Algorithm to cover all edges given starting node

Question

Working on an algorithm for a game I am developing with a friend and we got stuck. Currently, we have a cyclic undirected graph, and we are trying to find the quickest path from starting node S that covers every edge. We are not looking for a tour and there can be repeated edges.

Any ideas on an algorithm or approximation? I'm sure this problem is NP-hard, but I don't believe it's TSP.

Answer 1

Route Inspection

This is known as the route inspection problem and it does have a polynomial solution.

The basic idea (see the link for more details) is that it is easy to solve for an Eulerian path (where we visit every edge once), but an Eulerian path is only possible for certain graphs.

In particular, a graph has to be connected and have either 0 or 2 vertices of odd degree.

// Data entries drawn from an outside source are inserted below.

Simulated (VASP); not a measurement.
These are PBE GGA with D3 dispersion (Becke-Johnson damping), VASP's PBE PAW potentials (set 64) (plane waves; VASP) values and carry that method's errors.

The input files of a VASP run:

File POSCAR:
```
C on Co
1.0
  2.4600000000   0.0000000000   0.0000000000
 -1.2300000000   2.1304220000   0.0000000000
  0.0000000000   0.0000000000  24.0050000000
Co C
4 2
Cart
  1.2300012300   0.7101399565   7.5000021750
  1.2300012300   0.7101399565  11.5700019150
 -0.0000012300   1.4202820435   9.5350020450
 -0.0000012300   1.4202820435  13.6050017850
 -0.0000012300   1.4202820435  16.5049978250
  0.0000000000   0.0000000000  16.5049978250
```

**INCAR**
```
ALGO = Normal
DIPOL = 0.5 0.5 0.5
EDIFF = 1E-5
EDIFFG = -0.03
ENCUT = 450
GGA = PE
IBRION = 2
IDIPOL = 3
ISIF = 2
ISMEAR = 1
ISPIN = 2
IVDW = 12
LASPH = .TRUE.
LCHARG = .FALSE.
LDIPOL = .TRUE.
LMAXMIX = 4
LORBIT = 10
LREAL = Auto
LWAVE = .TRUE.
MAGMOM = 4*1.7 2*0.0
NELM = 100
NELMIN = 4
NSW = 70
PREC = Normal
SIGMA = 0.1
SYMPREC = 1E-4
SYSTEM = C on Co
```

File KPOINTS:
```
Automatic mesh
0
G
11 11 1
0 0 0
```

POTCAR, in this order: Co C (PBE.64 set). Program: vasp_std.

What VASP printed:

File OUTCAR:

However, it is possible to generalise this for other graphs by adding additional edges in the cheapest way that will produce a graph that does have an Eulerian path. (Note that we have added more edges so we may travel multiple times over edges in the original graph.)

The way of choosing the best way to add additional edges is a maximal matching problem that can be solved in O(n^3).

P.S.

Concidentally I wrote a simple demo earlier today (link to game) for a planar max-cut problem. The solution to this turns out to be based on exactly the same route inspection problem :)

EDIT

I just spotted from the comments that in your particular case your graph may be a tree.

If so, then I believe the answer is much simpler as you just need to do a DFS over the tree making sure to visit the shallowest subtree first.

For example, suppose you have a tree with edges S->A and S->A->B. S has two subtrees, and you should visit A first because it is shallower.

The total edges visited will equal the number of edges visited in a full DFS, minus the depth of the last leaf visited, which is why to minimise the total edges you want to maximise the depth of the last leaf, and hence visit the shallowest subtree first.